Daily Israel Report

Rare Coin from Hasmonean Rebellion Found in Temple Mount Rubble

A rare coin from the Hasmonean rebellion and a Temple half-shekel have been found in the rubble from illegal construction at the Temple Mount.
By Hana Levi Julian
First Publish: 12/21/2008, 1:26 PM

Israel News Photo: Ze'ev Radovan

A 14-year-old volunteer found a precious silver half-shekel coin used to pay taxes in ancient Temple times, and a coin minted during the Jewish rebellion against the Greek ruler Antiochus Epiphanes IV of the Chanukah story was also discovered in the rubble rescued from illegal construction carried out by the Muslim Wakf. 

Omer shows off his rare silver half-shekel find
(photo: Ze'ev Radovan)

Both coins were discovered recently in the Temple Mount sifting operation in Jerusalem's Emek Tzurim National Park. The project, funded by the Ir David (City of David) Foundation is now in its fourth year and is being carried out under the direction of Professor Gabriel Barkay of Bar Ilan University and archaeologist Tzachi Zweig.

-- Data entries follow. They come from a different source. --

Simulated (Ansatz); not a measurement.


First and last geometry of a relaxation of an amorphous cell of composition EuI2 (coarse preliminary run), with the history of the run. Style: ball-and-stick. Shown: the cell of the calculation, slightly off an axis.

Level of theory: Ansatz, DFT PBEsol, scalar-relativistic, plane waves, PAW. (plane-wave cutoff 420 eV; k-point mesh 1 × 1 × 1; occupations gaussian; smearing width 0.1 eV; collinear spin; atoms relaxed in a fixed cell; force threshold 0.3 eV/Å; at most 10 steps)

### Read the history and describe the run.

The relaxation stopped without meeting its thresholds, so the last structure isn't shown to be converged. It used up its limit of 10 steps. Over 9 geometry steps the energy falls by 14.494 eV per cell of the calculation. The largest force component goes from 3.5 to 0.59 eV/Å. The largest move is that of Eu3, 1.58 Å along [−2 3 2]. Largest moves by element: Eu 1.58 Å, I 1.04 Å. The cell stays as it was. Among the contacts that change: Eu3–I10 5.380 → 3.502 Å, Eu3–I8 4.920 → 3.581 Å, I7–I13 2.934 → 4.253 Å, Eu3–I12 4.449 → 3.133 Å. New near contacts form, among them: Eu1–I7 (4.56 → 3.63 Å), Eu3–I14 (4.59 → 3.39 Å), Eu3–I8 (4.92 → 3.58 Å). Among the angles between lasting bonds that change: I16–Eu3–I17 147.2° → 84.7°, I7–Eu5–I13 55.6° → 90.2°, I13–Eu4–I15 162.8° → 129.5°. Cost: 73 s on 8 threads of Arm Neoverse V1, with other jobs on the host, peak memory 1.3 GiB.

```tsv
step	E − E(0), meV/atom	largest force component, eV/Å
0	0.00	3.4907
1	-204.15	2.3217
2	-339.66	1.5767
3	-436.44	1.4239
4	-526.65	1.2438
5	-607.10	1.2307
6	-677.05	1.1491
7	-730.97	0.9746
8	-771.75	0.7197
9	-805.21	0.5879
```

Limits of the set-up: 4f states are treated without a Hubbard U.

Prof. Gavriel Barkay and volunteer Omer Ya'ari
(photo: Ze'ev Radovan)

Coin Minted During Period of Chanukah Story
The coin minted by Antiochus bears a portrait of the Greek monarch, who ruled from 175-163 BCE, during which time he looted the Temple of its treasures and erected a statue – an idol – in the sanctuary.

Coin minted during reign of Antiochus IV
(photo: Ze'ev Radovan)

The Hasmonean rebellion was directed against those actions, and the liberation of the Temple and its rededication are the events commemorated in the holiday of Chanukah which Jews have celebrated ever since.

"This is the first coin of its kind that has been discovered, in near perfect condition, in rubble that comes from the Temple Mount," said Professor Barkay.

Silver Half-Shekel is a 'Rare Jerusalem Find'
The silver half-shekel coin, discovered by 14-year-old Neve Daniel resident Omer Ya'ari, is one of those that were used to pay the annual Temple tax, appears to have been minted in 66/67 CE, the first year of the Great Revolt against the Romans. The tax, which every Jew was required to pay annually to the Temple, is described in Exodus (30:11-15).

Half shekel used to pay taxes to the Temple
(photo: Ze'ev Radovan)

On one side of the coin, a branch with three pomegranates is visible, with the inscription, "Holy Jerusalem." The other side of the coin bears a picture of a chalice from the First Temple and the words, "Half Shekel."

Such coins were apparently minted on the Temple Mount itself by the Temple authorities, according to the Israel Antiquities Authority. It is considered one of the rarest of finds in Jerusalem archaeology. "Though the coin is in excellent condition, it does have signs of having been damaged by fire, most likely the fires that destroyed the Second Temple in 70 CE," noted Barkay.
... it's part of a larger trend of illegal work carried out by the Wakf to 'revise' history and to eradicate the remains of Jewish history on the Mount.

This is the first time that such a coin has been discovered in rubble from the Temple Mount itself, although similar coins have in the past been found elsewhere in Jerusalem and at Masada.

Temple Mount Rubble: 3,500 Ancient Coins So Far
The illegal construction and excavation work carried out in November 1999 by the Muslim Wakf on the Temple Mount destroyed countless priceless archaeological treasures from the history of the region.

The work, which caused irreparable damage to the site, "is part of a larger trend of illegal work carried out by the Wakf to 'revise' history and to eradicate the remains of Jewish history on the Mount," charged Barkay. 

"The rubble from this illegal work was removed by bulldozers and trucks and discarded in the Kidron Valley. Though these remains are no longer in their original context, they contain important archaeological material," he said.

Professor Barkay at the salvage site
(photo: Ze'ev Radovan)

To date, over 40,000 volunteers carefully sifting every day through the rubble of the construction site have succeeded in recovering more than 3,500 ancient coins, ranging from the Persian Period to the Ottoman Period. For those who might want to consider volunteering, Barkay noted that applications are welcomed and accepted through the City of David Foundation.

The Temple Mount Sifting Project welcomes visitors during the Chanukah holiday vacation and at other times. The site may be reached by way of the access road along the western slope of Mount Scopus toward the Ein Tzurim National Park, and is open Sunday through Thursday, 8:00 a.m. to 4:00 p.m., and Fridays from 8:00 a.m. to 1:00 p.m.